Sunday, April 13, 2014
'Young Riders' S1 DVD: How the West Was Studly
TGG Direct releasing a new gift box set of the 24-episode 1989-1990 first season of the ABC action-adventure Western series "The Young Riders" provides a great chance for folks who jumped in with the second and third season gift box sets of this fun and exciting program to see how it all began. Prior reviews on Unreal TV share thoughts on the second season and opinions regarding the third one.
Another nice thing about the first season set is that it does not experience the clearance issues that result in the second and third-seasons sets excluding some episodes. It seems that the first-season set includes all 24 episodes from that year.
The basic premise of the first season of "Riders" is that the group of studliest young bucks ever to populate a television series portray employees of the Pony Express mail delivery system in 1860s Kansas.
Stephen Baldwin leads the group as a younger and fictionalized version of Western showman Buffalo Bill Cody, who also was a Pony Express rider. Josh Brolin co-stars as "Jimmy" Hickok, whom an early "Riders" episode establishes (just like the real-life James Butler Hickok) as the inspiration for legendary gunman "Wild Bill" Hickock.
The pilot establishes how the less studly but much more adorable rider known throughout most of the series as "The Kid" comes to acquire his beloved horse Katy and join the moderately wild bunch that would somehow form a family.
The Kid also sets himself aside early on by being the first in the group to learn that rider "Lou" is really "Louise." This discovery leads to a courtship that plays a significant role in the wrapping up of "Riders" in its third season.
Half-breed Native American Buck is just as dreamy as his colleagues and facilitates numerous story lines regarding the challenges that Native Americans who live in the anglo world face during a period in which those two groups are actively battling for the same land and right to live their traditional way of life.
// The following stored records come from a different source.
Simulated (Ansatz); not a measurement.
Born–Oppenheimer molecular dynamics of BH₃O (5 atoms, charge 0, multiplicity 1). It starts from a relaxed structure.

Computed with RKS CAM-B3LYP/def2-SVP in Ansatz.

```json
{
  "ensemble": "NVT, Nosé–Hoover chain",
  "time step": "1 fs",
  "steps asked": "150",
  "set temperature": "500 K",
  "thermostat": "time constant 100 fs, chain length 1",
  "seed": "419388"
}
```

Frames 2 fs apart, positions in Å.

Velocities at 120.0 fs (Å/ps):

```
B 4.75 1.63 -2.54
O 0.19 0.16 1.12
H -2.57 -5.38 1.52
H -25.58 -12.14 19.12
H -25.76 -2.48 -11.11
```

The first-season episode "The Home of the Brave" introduces the element of the inner turmoil with which Buck struggles. A series of raids by a group led by Buck's brother both tests his loyalty to his fellow riders and townspeople and intensifies the prejudice of the general population.
Being mute is the characteristic that distinguishes rider Ike in this awesome 19th century boy band. His quiet demeanor extends beyond his ability to speak, but he is relatively quick to anger when properly provoked.
Ike's most memorable first-season episode has him fall in love with a mail-order bride from Baltimore who finds herself stranded on arriving in Kansas. His facial expressions are particularly communicative in this one.
No "Riders" review would be complete without mentioning the trio who at least try to guide our boys (and girl) and (try to) keep them out of trouble.
Team supervisor Teaspoon Hunter is seemingly nothing more than a wild old coot but has more wisdom behind his perpetually unshaved face that one would expect. He is also the center of a particularly awesome episode that is an homage to the classic 1963 film "The List of Adrian Messenger." The "Riders" episode has Teaspoon seeking to protect his fellow survivors of the Alamo and to discover who is killing them.
Melissa Leo plays station caretaker/den mother Emma Shannon; although she can be strict with her boys, she regularly shows how much she sacrifices to keep them happy and free of bullet holes.
Dreamy Brett Cullen plays Marshal Sam Cain, whose efforts to keep the boys out of the line of fire often fails. He is also sweet on Emma, and their courtship becomes a major plot point in the series.
A "very special" two-part season finale addresses the issues of states' rights generally and the upcoming Civil War more specifically. This one has "Hawks' Raiders" creating mayhem both in support of the southern states to govern themselves as they see fit and to oppose the cavalry abusing its authority in frontier states.
The local Army officers commandeering supplies and horses do not help the effort of this group to get the locals to support their cause.
This episode additionally involves sending The Kid on an exciting and dangerous undercover mission.
The final thought regarding the first 24 adventures of the easy-on-the-eyes rough riders are that this group does a great job putting on a wild west show that offers both gun fights and discussion-provoking social commentary. Further, many episodes end with a traditional ride into the sunset.